Closed Jetroid closed 5 years ago
@Phil-Friderici what do you think?
@Jetroid Thanks for your work !
@ghoneycutt Looks good to me. :+1: The added functionality makes sense. Code & tests are corresponding.
I've modified your provided tests to incorporate the denied_users list. I understand that in some of the later tests you used .with_content(), (which I presume is because of the lack of consistent hash ordering), and this means that I couldn't test that the denied_users came before the allowed_users in the file without making the tests unreadable, which is not ideal. Otherwise the tests should all be fine and cover all cases.
From my perspective it's good enough to have one full example which proofs the right sequence [1]. So I appreciate using the simple and readable .with_content() tests afterwards.
Maybe the wording in the template should get better alligned: deny any users listed here allow only the groups listed
[1] https://github.com/Jetroid/puppet-module-pam/blob/master/spec/classes/accesslogin_spec.rb#L110-L123
Hi @ghoneycutt, @Phil-Friderici, I have made the wording more consistent. See latest commit.
We have done a major version upgrade to support Puppet 5 and 6. This involves the transition to hiera data in modules, acceptance testing, type validation in parameters and more.
Your contribution is greatly appreciated! Please check it out the new version 3 and re-open if needed.
Hi ghoneycutt,
My organisation needed to be able to have a list of users who are explicitly denied in access.conf even if they are in an allowed group. I couldn't see support for this anywhere in your README so I've provided support for a denied_users (baddies list) parameter. Users or groups in this list will be denied regardless of if they are in the allowed groups.
I wanted to make the changes to access.conf.erb DRY, but I'm relatively new to using erb templates and using a 'def' caused me no end of errors where it seemed the interpreter was parsing the template wrong, so I decided to drop it for this which is functional. Perhaps you know a better way?

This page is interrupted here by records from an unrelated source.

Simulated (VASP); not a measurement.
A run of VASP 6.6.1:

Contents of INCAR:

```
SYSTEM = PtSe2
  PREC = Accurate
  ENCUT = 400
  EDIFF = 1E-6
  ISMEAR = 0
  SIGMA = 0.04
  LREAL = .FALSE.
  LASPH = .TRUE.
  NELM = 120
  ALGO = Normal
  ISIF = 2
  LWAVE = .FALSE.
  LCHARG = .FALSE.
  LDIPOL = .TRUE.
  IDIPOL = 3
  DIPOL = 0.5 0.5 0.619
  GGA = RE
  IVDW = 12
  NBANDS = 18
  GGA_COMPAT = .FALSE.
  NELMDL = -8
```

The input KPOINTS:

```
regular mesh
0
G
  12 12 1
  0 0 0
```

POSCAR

I've modified your provided tests to incorporate the denied_users list. I understand that in some of the later tests you used .with_content(), (which I presume is because of the lack of consistent hash ordering), and this means that I couldn't test that the denied_users came before the allowed_users in the file without making the tests unreadable, which is not ideal. Otherwise the tests should all be fine and cover all cases.
Thanks for the good work with the modules! Regards, Jetroid.